Panfish

THE BOYS OF FALL

Neil Travis - Oct 16, 2017

The mid-October sky was gun metal gray with scudding dark clouds hiding the surrounding mountain peaks already white with the first snows of the approaching winter. The gusting winds sent leaves cascading from the cottonwoods along the river bottoms; like flocks of colorful birds driven before the cold blast of winter. In the tail-out flats of the Yellowstone River brown trout were digging redds preparing to launch a new generation and eager rainbows were lurking nearby hoping to snag a few eggs that might drift away in the current.

Two anglers sat in a pickup truck clutching streaming cups of coffee, watching the water on one of the spring creeks that flow into the Yellowstone south of Livingston. The surface of the water reflected back the color of the sky; the surface a cold gray, unbroken except for the upwelling currents of hidden weed beds. The gusting wind riffled the surface but between the gusts tiny shapes began to appear. Dark grayish wings, like tiny sails raised before the wind, marked the beginning of a hatch of tiny fall Baetis. A shaft of sunlight broke through the overcast and the flurry of tiny flies paused but returned with increasing vigor when the clouds once again overwhelmed the weak late autumn sun. Now the surface of the water was broken by the noses of trout rising to intercept the tiny mayflies as they drifted helplessly; pushed and driven by the gusty winds. A cold rain, driven by the gusty winds greeted the anglers as they exited the warm cab of the truck. Bodies sheathed from the biting winds and spitting rain by layers of wool and neoprene they set forth to challenge the wind and the rain in pursuit of the rising trout.
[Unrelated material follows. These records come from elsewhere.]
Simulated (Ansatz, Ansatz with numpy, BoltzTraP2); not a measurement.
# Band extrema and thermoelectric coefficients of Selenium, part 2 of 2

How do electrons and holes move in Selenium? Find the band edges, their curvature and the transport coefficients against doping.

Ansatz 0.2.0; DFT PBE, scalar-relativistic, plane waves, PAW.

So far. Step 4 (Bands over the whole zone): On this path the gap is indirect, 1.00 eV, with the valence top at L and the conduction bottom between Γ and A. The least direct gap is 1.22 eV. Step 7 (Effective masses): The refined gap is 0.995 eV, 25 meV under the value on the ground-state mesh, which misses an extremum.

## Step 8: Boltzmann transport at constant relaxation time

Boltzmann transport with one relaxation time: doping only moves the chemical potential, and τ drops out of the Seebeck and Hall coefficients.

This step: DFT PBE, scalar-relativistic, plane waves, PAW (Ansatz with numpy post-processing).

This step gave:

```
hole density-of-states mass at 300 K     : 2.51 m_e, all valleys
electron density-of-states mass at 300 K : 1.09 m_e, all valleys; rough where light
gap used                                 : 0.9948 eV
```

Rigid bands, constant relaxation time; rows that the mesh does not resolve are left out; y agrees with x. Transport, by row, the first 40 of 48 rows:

The spitting rain quickly turned to a cold wet snow carpeting the golden streamside grass with a blanket of pristine white. Soon wind and the snow drove the anglers back to the warm cab of the truck, exposed hands and faces raw from the cold wet snow, but not before they had hooked several nice trout.

Overnight the snow continued to fall and by morning the valley was carpeted with several inches of white. Like the seasons, the boys of fall would await the coming of another spring and the hopeful promise of another year.